Recorded music history is filled with instruments that appeared for a brief time, then were never heard from again—relegated to the dustbin of too-quirky, heavy, awkward, tonally-unpleasant, or impossible-to-tune-and-maintain. Then there are instruments—once they assumed their basic shape and form—that have persisted largely unchanged for centuries. The Mellotron falls into neither of these categories. But it may in time transcend them both in a strange way.
“Of all of the strange instruments that’ve worked the edges of popular music,” writes Gareth Branwyn at Boing Boing, “the Mellotron is probably the oddest. Basically an upright organ cabinet filled the tape heads and recorded tape strips that you trigger through the keyboard, the Mellotron is like some crazy one-off contraption that caught on and actually got manufactured.”
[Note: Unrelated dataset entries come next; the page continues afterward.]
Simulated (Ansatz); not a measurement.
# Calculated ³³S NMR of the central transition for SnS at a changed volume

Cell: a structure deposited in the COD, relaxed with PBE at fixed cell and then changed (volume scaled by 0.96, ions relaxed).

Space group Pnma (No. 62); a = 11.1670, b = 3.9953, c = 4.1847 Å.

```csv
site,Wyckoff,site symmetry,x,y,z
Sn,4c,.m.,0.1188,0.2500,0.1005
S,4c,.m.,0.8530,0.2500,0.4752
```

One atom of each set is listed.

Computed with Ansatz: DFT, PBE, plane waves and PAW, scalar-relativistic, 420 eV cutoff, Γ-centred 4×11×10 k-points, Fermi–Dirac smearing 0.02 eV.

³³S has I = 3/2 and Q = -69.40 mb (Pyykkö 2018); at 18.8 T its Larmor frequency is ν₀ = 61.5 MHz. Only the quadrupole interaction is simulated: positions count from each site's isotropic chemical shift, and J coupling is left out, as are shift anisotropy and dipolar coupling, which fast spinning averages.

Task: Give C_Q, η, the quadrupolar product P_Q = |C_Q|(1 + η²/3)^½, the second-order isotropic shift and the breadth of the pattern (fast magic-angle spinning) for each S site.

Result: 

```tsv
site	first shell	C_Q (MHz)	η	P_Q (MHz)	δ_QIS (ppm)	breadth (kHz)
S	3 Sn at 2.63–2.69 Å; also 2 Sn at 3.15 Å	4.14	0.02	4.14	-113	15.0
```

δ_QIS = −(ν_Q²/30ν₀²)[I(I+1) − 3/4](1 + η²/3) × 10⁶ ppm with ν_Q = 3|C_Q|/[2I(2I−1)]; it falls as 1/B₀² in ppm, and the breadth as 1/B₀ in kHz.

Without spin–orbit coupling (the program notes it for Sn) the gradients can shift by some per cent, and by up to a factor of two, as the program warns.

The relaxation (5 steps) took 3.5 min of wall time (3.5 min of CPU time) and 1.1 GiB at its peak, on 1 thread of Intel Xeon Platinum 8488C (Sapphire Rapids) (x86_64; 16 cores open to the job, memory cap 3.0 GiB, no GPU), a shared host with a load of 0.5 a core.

First made in England in 1963, it appeared in various models throughout the seventies and eighties. It has reappeared in the nineties and 2000s in improved and upgraded versions, all leading up to what Sound on Sound called “the most technologically sophisticated Mellotron ever,” the 2007 M4000. In the video above Allison Stout from Bell Tone Synth Works, a music shop in Philadelphia, PA, demonstrates a much earlier, far less advanced M400 from 1976.
Not only did the Mellotron beat the odds of remaining an unworkable prototype; the proto-sampler became a psychedelic signature: from “Strawberry Fields Forever” to the Moody Blues and David Bowie’s “Space Oddity.” It populated early prog rock, thanks to Yes’s Rick Wakeman, who played on Bowie’s space rock classic in 1969, and to Ian McDonald, who fell for the instrument that same year as a founding member of King Crimson. (See enthusiastic YouTuber “Doctor Mix” play Mellotron parts from well-known songs above.)
The instrument’s slightly cheesy, Lawrence-Welk-orchestra-like sounds somehow fit perfectly with the loose, spacious instrumentation of prog and psych rock; its sound will live as long as the music of The Beatles, Bowie, and everyone else who put a microphone in front of a Mellotron. Yet in most of its iterations, the Mellotron has lacked the characteristics of a melodic instrument that survives the test of time. It is finicky and prone to frequent breakdowns. It is limited in its tonal range to a series of tape recordings of a limited number of instruments.
In the case of the Mellotron M400 at the top, those instruments are violin, flute, and cello. Do the sounds coming from the Mellotron in any way improve upon or even approximate the qualities of their originals? Of course not. Why would musicians choose to record with a Mellotron at a time when analogue synthesizers were becoming affordable, portable, and capable of an expressive range of tones? The answer is simple. Nothing else makes the weird, warm, warbly, whirring, and entirely otherworldly sound of a Mellotron, and nothing ever will.